Column-Oriented Databases vs RDBMS and Oracle
This is the second part of my article about Column-Store databases. In the first part Column-Oriented Databases – Old Idea, New wave I was focusing on topics like performance and functionality of Column-Oriented Databases and their comparison to RDBMS, specifically to Oracle database. This time I will continue the comparison of two database camps – Column-Stores vs Row-Stores – in areas of compression, partitioning. I’ll mention also the usage of Column-oriented storage benefits in Oracle products, like for example a new Oracle 12c database In-Memory Option.
Compression of columns vs rows
One of the potential advantages of column-oriented storage is the possibility of good compression. It is important to understand why compressing the data can be advantageous. It is not primarily the pure cost of having enough disk space to cover the physical size of the data that matters – disks are relatively cheap and are getting larger and cheaper at a steady rate. Rather, the potential benefit is when data has to be retrieved from disk as part of processing queries. Good I/O bandwidth is not cheap and techniques, such as compression, that reduce the size of the data that is retrieved from storage can be very advantageous, although there is usually some CPU-cost associated with compressing and uncompressing the data.
Oracle for example provides several major mechanisms for utilizing compression to benefit query processing. One is the row-level objects compression feature; another is Exadata Hybrid Columnar Compression – HCC (see below).

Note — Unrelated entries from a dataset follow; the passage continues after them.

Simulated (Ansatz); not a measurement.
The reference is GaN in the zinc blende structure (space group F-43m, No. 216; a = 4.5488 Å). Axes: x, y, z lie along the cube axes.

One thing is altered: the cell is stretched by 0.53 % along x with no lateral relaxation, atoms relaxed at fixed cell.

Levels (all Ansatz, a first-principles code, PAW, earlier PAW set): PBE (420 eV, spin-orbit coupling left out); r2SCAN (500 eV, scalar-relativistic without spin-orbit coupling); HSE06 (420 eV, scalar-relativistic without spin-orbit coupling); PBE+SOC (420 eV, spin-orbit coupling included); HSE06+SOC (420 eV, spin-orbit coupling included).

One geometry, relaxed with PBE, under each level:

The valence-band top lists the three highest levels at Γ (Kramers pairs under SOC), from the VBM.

Partitioning VERTICAL vs HORIZONTAL
Column-oriented storage is a form of vertical partitioning of the data. One of the disadvantages of this type of partitioning is the cost of joining different partitions to reconstruct a row. This cost usually never highlighted in column database benchmarks. Since, conveniently, the “projections” were created for the queries in a way that obviated the need to join them. In reality, the impact of vertical partitioning on operations like joins, updates, and date loads makes it hard to use since the possible benefits are very workload dependent and it can make some operations in a workload run much slower even if there are others that run faster.
There is another form of partitioning that exists in RDBMS and that lacks the kind of drawbacks associated with vertical partitioning, namely horizontal partitioning. Horizontal partitioning has tremendous benefits for performance, availability, and manageability. Benefits include:
– Partition pruning
– Partition-wise joins
– High availability
– ETL processing
Implementation of horizontal partitioning provides users with a high degree of flexibility due to different options for partitioning criteria.
RDBMS are not pure Row-Stores
I’m certain if columnar data stores are the new wave of the future that become a proven technology, you can be sure Oracle will have it. In fact best columnar stores advantages are already utilized in the RDBMS market leader. Some features examples are below:
Oracle user Hybrid Columnar Compression (HCC) in own Exadata machines. HCC is a compression method for organizing how data is stored on Exadata machines since 11gR2 version. Instead of storing the data in traditional rows, the data is grouped, ordered, stored and compressed one column at a time.
Oracle In-Memory Database
Oracle In-Memory Database is a Row-Store but it uses in-memory columnar compression. It provides the ability to compress database objects at the column level, thus storing the data more efficiently. This mechanism provides space reduction for tables by eliminating the redundant storage of duplicate values within columns and improves the performance of SQL queries that perform full table scans.
Oracle 12c database In-Memory Option
Oracle 12c database In-Memory Option will be released with next PatchSet in June 2014 and will use in-memory cache with columnar structure.
As a conclusion, proponents of column-oriented databases have recently been making claims that would make it seem like this storage organization is far superior to row-oriented storage. In support of such claims, magic benchmarks have been published that, unlike industry standard benchmarks like TPC-H, avoids joins and only measures how fast a materialized view can be scanned. Such a benchmark tells very little about the pros and cons of column-oriented storage in real-world data warehouse environments. In reality, column-based storage and vertical partitioning are old concepts that have both advantages and disadvantages. In the complex world of data warehousing, there may well be scenarios where such storage organizations have some benefits. However, for real-world environments, it is likely that both the scenarios and benefits are limited compared to long-established Oracle features like materialized views, bitmap indexing, horizontal partitioning, built-in OLAP and other valuable features required for production database solutions.